Renaissance Capital, a Russian investment bank, has lowered its 2017 interest rate forecast for Nigeria to 14 percent from 18 percent previously, according to a note written by Yvonne Mhango, the bank’s Sub-Saharan Africa Economist.
The revised forecast comes a day after the Monetary Policy Committee of the Central Bank of Nigeria voted to retain benchmark interest rate at 14 percent in a bid safeguard the recent improvements in the country’s macro-economy.
“We believe the committee’s mention of FX stability and lower inflation in 2H’17, on the back of 3Q’17 harvests, lowers the probability of a rate hike,” Mhango said. “So, we revise down our YE17 policy rate forecast to 14 percent, from 18 percent previously. Although a rate hike is no longer our base case, we think the risk to the policy rate remains to the upside, because inflation bottoms in the early teens, by our estimate.”

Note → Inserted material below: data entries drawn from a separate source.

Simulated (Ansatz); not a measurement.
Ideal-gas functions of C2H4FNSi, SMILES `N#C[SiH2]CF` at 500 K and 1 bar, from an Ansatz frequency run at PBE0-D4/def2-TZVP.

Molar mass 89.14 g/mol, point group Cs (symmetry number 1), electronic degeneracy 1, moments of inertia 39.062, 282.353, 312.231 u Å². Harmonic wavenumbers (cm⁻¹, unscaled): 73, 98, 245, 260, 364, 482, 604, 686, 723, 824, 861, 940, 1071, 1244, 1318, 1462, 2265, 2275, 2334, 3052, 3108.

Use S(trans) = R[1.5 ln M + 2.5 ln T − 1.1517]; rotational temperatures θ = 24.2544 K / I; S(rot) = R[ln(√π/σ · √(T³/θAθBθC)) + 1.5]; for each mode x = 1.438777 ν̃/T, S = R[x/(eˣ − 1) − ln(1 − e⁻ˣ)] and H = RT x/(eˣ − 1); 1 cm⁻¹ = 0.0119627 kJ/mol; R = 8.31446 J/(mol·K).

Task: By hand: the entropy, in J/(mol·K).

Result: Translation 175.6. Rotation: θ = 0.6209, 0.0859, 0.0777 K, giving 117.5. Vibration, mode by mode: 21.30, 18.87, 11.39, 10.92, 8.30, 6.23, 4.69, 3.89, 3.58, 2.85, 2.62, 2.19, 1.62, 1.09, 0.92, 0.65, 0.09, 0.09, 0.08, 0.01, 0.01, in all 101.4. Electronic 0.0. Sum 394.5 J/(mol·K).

In Kenya, Rencap said it sees flat rates in the short term after the country’s central bank kept its benchmark interest rate at 10 percent on July 17th.
“We see inflation falling back into the central bank’s 2.5-7.5 percent target region by 1Q’18 and a flat policy interest rate in the short term,” Mhango said. “This implies the real policy rate, which turned positive in June, will edge up in the short term. . .. In the event of potential violence surrounding the 8 August elections, the risk of a rate hike to stabilize the overvalued shilling increases.”
Rencap said it expects the Bank of Ghana to further lower rates this year after the apex bank cut rates by 150 basis points to 21 percent on July 24th.
“We maintain our YE17 policy rate forecast of 20%, implying we think another 100-bpt cut is likely by YE17,” Mhango said. ‘The central bank expects inflation in the 6-10% target range in 2018. On our model, this happens in September 2018. Even then Ghana will still have one of the highest positive real rates in the region, implying it will continue to attract FX inflows. This is positive for the undervalued cedi and by implication, inflation.”